Sunday, October 25, 2020

Review of Thomas Sowell's "A Conflict of Visions"

In this survey of the political economy literature, originally published in 1987, Thomas Sowell finds that there are two distinct overarching visions of human political theory, which he labels constrained and unconstrained. According to Sowell, these visions are present in authors' ideas, even if the authors themselves are perhaps not completely aware of their assumptions. The background of these ideas constitute a vision that is implicit, and rarely stated, even in the original text. Since these visions are, or were prior to Sowell's analysis, undiscovered, they are not explicitly cited in commentary or criticism of the literature. In writing this book Sowell is creating a new avenue of analysis of the political philosophy.
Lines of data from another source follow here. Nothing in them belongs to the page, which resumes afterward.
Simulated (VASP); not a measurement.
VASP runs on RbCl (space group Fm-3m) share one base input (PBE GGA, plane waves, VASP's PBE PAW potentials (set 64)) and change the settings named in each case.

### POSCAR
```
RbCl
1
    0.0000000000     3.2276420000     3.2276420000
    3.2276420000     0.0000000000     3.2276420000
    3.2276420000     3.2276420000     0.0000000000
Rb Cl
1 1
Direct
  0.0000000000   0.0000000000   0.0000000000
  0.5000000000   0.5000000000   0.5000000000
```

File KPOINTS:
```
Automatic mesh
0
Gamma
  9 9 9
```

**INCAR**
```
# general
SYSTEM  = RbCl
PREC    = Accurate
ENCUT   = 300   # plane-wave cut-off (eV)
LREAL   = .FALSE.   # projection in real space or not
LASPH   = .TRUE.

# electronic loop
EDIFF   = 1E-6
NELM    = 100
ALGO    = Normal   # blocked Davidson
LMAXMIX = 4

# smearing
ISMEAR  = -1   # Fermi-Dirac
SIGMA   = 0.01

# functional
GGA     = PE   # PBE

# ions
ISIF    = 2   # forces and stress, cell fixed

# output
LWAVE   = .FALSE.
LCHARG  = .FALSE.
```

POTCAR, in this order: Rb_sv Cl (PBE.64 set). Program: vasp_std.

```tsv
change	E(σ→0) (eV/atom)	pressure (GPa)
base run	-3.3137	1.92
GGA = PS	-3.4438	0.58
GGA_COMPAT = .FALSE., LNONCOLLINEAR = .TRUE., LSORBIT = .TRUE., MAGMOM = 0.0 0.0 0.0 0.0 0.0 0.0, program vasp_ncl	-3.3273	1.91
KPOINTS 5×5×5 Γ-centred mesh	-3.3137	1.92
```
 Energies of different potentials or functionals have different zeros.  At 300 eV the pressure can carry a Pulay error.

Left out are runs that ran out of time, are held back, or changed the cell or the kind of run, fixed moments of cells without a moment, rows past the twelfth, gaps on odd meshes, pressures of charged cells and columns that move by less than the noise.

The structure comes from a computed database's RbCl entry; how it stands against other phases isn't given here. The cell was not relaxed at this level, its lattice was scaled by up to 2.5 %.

It is no secret that contention among political philosophers exists. The common sense of this is right vs left, capitalism vs communism, free markets vs planned economies, though this is an oversimplification and not the line along which the constrained/unconstrained divide runs. Unlike scientific and technical fields, in which theory, experiment, and evidence gradually cause evolution of the field and ongoing consensus as to truth and falsehood (more properly, quality of resistance of hypotheses to falsification), political philosophy conflicts have never been resolved in the several hundred years since The Enlightenment. This is in part because of contending interests, which lie at the heart of the constrained and unconstrained visions.

This is not to say that each of the philosophers write what is firmly classifiable as one or the other. Some are hybrids, and some change from one type to the other as an expectation of societal change over time. 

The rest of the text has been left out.